THINGS FALL APART – We Are All…
(2006 Crustacean Records)
Written by John Payne
The first time through, listening to Things Fall Apart’s EP We Are All…is a bit like getting really drunk and then seeing a great band you’ve never heard of before. When it’s over, you have a hard time remembering anything specific about the songs. You just remember that they rocked and kicked ass.
In that sense, We Are All…is an impressionistic album, one that must be consumed and appreciated as a whole. It’s a 14-minute-45-second blur, unified by consistent guitar and vocal tones that don’t really change much from song to song. To say it’s a blur isn’t to say that it’s sloppy; both solid production and great musicianship are two obvious characteristics of the disc. But frequent sharp turns from melody to dissonance, unpredictable drumming, and a near-absence of hooks render the album disorienting. There are no choruses and there is very little repetition, lyrical or otherwise. Even musical phrases that are repeated are difficult to detect and may still not qualify as “hooks”; they certainly don’t qualify as pop hooks. As a result, these aren’t songs that get stuck in your head after the fact. But during the fact these songs crush your head in. The aggressive vocals are layered nicely and make a big contribution to the band’s unpredictable feel. This is great hardcore, reminiscent at times of bands like Fugazi and At the Drive In, while also carving out their own, even heavier niche.
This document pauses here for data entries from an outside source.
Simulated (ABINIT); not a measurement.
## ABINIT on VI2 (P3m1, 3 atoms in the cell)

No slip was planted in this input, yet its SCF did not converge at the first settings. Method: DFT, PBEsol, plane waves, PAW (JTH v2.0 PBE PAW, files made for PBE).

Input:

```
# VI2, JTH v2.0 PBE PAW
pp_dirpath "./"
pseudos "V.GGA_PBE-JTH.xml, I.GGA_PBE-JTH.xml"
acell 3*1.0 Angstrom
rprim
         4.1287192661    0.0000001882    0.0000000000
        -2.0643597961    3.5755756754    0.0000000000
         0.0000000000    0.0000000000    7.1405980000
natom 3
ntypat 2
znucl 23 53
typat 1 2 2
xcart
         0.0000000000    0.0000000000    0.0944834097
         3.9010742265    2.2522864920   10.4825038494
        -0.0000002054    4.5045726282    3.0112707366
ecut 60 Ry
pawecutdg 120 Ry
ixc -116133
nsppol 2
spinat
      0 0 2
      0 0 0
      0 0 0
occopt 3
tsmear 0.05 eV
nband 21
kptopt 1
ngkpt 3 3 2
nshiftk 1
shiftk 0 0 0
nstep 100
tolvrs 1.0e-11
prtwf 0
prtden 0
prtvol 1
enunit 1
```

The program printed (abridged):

Particularly impressive is Things Fall Apart’s lyrical content. It expresses a very grim view of war and capitalist society, but does so in a very sophisticated and poetic manner. John Steinbeck is even quoted in the first song, “The Least We Can Do,” and the band aspires to have intelligent, thought-provoking lyrics such as “Don’t dare dismiss the reality / Of what we’re not seeing / Would they consider it a measure of our humanity / That we’d lose sleep (or a measure of the least).” Anti-war song lyrics certainly aren’t rare, but they’re rarely so stylish; it’s not just “Fuck Bush.” On “Inveterate,” the band even expresses doubt about the value of that kind of anti-war statement: “Being right doesn’t matter anyway / It never did / We could say ‘shame on them’ again / But nothing’s changed and I’m afraid.” Lyrics this heavy and well written are found on each of the four tracks.
While less important than the music itself, it should be noted that this album is very beautifully packaged, with a sleeve featuring excepts from writers such as Noam Chomsky, a wrapping complete with a music staff on which “Taps” is written, and a striking wax imprint sealing it.
We Are All…is another fine release from Crustacean Records, whose lineup continues to produce unique hard-rock sounds. Though this album is difficult to internalize, it pays off when despite the disc’s brevity, you are able to discover something new every listen, even after hearing it dozens of times.